Re: fsync reliability

From: Greg Smith <greg(at)2ndQuadrant(dot)com>
To: pgsql-hackers(at)postgresql(dot)org
Subject: Re: fsync reliability
Date: 2011-04-25 16:00:13
Message-ID: 4DB59A8D.9060004@2ndQuadrant.com
Views: Raw Message | Whole Thread | Download mbox | Resend email
Thread:
Lists: pgsql-hackers

On 04/23/2011 09:58 AM, Matthew Woodcraft wrote:
> As far as I can make out, the current situation is that this fix (the
> auto_da_alloc mount option) doesn't work as advertised, and the ext4
> maintainers are not treating this as a bug.
>
> See https://bugzilla.kernel.org/show_bug.cgi?id=15910
>

I agree with the resolution that this isn't a bug. As pointed out
there, XFS does the same thing, and this behavior isn't going away any
time soon. Leaving behind zero-length files in situations where
developers tried to optimize away a necessary fsync happens.

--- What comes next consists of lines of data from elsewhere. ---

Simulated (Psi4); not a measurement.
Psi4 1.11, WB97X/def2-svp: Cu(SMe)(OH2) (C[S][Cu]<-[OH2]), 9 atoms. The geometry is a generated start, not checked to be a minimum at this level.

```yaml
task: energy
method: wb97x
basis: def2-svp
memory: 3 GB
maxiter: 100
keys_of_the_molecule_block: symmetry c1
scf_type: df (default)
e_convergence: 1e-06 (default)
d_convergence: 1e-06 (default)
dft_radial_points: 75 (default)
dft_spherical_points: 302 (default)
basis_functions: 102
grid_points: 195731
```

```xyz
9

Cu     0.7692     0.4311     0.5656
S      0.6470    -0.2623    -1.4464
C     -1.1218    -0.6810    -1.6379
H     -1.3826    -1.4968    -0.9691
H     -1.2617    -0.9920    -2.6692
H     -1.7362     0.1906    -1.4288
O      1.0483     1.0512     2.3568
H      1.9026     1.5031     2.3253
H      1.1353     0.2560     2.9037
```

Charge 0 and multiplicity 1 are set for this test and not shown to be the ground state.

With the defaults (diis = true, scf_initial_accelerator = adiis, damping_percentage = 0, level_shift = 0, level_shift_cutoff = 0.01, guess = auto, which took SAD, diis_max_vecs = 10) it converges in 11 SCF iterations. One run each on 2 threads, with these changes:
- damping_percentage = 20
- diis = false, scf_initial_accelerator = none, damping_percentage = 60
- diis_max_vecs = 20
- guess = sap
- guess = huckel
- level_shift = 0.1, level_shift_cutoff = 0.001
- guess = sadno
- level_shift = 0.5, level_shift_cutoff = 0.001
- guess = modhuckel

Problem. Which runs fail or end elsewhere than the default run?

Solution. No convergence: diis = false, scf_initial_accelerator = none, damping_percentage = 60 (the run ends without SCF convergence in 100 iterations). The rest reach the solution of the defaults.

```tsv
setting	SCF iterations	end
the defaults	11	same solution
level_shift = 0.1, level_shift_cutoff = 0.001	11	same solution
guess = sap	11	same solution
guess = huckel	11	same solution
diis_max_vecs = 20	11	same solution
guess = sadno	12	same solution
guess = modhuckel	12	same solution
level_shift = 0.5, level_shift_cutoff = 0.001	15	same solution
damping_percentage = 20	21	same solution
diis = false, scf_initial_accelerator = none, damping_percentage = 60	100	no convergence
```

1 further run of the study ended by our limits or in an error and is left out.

Here's the part where the submitter goes wrong:

"We first added a fsync() call for each extracted file. But scattered
fsyncs resulted in a massive performance degradation during package
installation (factor 10 or more, some reported that it took over an hour
to unpack a linux-headers-* package!) In order to reduce the I/O
performance degradation, fsync calls were deferred..."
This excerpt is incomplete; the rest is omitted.